The primary exhaust pipe should be larger than the exhaust port exit, and in-line with the port's orientation (not necessarily perpendicular with the face of the flange). The short radius of the port should meet the inside edge of the primary tube, while the long radius of the port should fall short of the other inside edge of the primary tube, creating a "step" in exhaust flow no less than 1/16", preferably 3/16" on the long radius side.
Exhaust pipes should be coated to reflect heat energy back into the exhaust flow, and should be wrapped with insulation on the outside to prevent conductive heat transfer out of the exhaust system.
This setup creates a venturi effect out the exhaust valve through the port and into the exhaust tube, while maintaining heat energy necessary for quick turbine spooling.
Velocity is equally important, so keeping exhaust tubes small and short are preferable to big an long. Resonance tuning may be effective, but any gain would be miniscule compared to the potential for engery loss due to added tube length. Satisfy yourself that equal length tubes are sufficient.
What's this got to do with the perfect turbo cam? Well, cam's have an exhaust lobe right? They effect the exhaust valve right? So there you go.
Rod ratio.
I love this one.
Nothing gets folks so worked up about nothing except perhaps compression.
What rod ratio shoud I run? Uh, how about who cares?

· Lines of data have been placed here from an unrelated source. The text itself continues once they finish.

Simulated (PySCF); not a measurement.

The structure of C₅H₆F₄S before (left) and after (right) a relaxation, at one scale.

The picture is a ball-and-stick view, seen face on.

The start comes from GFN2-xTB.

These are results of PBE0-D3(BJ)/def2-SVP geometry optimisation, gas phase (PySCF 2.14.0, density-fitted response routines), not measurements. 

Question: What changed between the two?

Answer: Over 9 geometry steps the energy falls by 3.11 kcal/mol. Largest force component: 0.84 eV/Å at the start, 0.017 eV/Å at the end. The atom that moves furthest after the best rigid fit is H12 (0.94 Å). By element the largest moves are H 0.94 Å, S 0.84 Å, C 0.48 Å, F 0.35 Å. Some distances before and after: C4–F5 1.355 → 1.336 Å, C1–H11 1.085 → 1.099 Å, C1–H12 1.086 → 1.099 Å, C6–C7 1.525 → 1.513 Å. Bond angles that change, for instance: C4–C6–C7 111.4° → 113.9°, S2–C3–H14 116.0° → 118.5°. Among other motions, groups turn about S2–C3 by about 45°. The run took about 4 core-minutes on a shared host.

We are dealing with a VW engine that has from the factory a 1.96 rod ratio. Don't tell me about long rod ratios. That's long.
Rod ratio has a couple of things it really influences, well, three that I can think of off the top of my head. Intake change, combustion and exhaust gas expulsion. That's all. So it can't possibly be important, can it?
If you run longer rods your engine will not get going until higher RPM, right? Well, maybe. What a higher rod ration does is average out the piston speed. There's a lot of geometry involved, and John Connolly has written an EXCELLENT articel in VWT a year back or so describing the effects of changing the rod ratio, so I won't even TRY to repeat that. Find it. Read it. Know it.
Short version is, a longer rod ratio slows the piston near TDC and speeds it up near BDC when compared with a shorter rod ratio. One bit I'll repeat from JC's article that struck home with me, but in my own words. If a 100mm diamter crankshaft is rotating 60 RPM then each second the outside of the crank travels 100x3.1416 mm, or 314.16mm. If you have a 100mm rod attached to that crankshaft, how far will that piston travel in the first 90 degrees of rotation, the top half after TDC? 100mm. How far will it travel in the next 90 degrees of rotation, the bottom half before BDC? 0.0mm. How far will the piston travel in the next 90 degrees immediately following BDC? 0.0mm. How far will the piston travel in the last 90 degrees before TDC? 100mm. The average speed of the piston is only 50mm/sec. The peak speed is 400mm/sec, or some such. It has 1/4 of 1 second to travel 100mm. Yet it is at a dead standstill for 1/2 second at a time. The G-forces at TDC are as high as they can be.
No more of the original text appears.